5 Examples of Negative Feedback on eBay and How to Avoid Them

I’ve been buying and selling on eBay for almost five years. I’ve rarely had negative feedback on my account because I follow a few basic principles, but it does happen. I witness it a lot from sellers that I buy from. Over the years, I’ve noticed the trends of why a seller gets negative feedback and here are five common examples.

1. “Where is my item?” As a seller, it’s important to keep your buyer up to date and overly communicate. Your customers want to be in the know about every detail of their package. It may sound weird but for some it’s necessary to keep them from worrying that their package has been lost. Let them know when you’ve given the package to the post office, what the tracking number is and even try to email them when it arrives, even though the tracking states so.

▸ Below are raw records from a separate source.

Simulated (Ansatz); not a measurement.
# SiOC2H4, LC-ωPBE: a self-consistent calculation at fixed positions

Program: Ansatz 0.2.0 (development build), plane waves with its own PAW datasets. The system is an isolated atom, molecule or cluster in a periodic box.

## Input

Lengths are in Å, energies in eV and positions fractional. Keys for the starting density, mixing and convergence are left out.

2. “Slow shipping”. The best way to combat this is to ship as fast as possible, typically within one or two days of the sale. Shipping can be slow even if it’s out of your control. A package that arrives in two days can still be considered slow if you took four days to ship it. Also, tracking takes a while to update, so it may appear that it hasn’t moved for days. However, the sooner you ship the sooner information is available. So don’t risk getting negative feedback for an extra day to ship.

3. “Smelt of smoke”. For some reason a lot of eBay sellers must smoke because I’ve been surprised to see this so often. Make sure, when shipping an item, you get someone else to smell it. If you smoke, you may be immune to the smell and wouldn’t be able to tell the difference. If it does have an odorous smell, wash it or simply don’t sell it.

4. “Poor communication”. It’s most common after a sale goes bad and a seller refuses to resolve the issue. When a sale goes bad, the best thing to do is communicate with the buyer. Some sellers simply send a refund and hope that resolves the issue. Though, many buyers may be upset and may still leave negative feedback. Humble yourself and allow the buyer to explain and express themselves while you apologize. This shows the seller that it wasn’t intentional and you value the sale.

5. “Poor condition”. You’ve heard the phrase, “no news is good news”. Sellers sometimes have a habit of not giving enough information about their products. They think if they over-explain a product, they will be trapped by their words if it’s not as so. However, this can work in reverse. Just because you didn’t explain that a shirt had a hole in it, doesn’t mean you aren’t liable for it. Make sure to accurately picture and explain all of the defects in the item before listing it and even still, maybe think twice about selling it.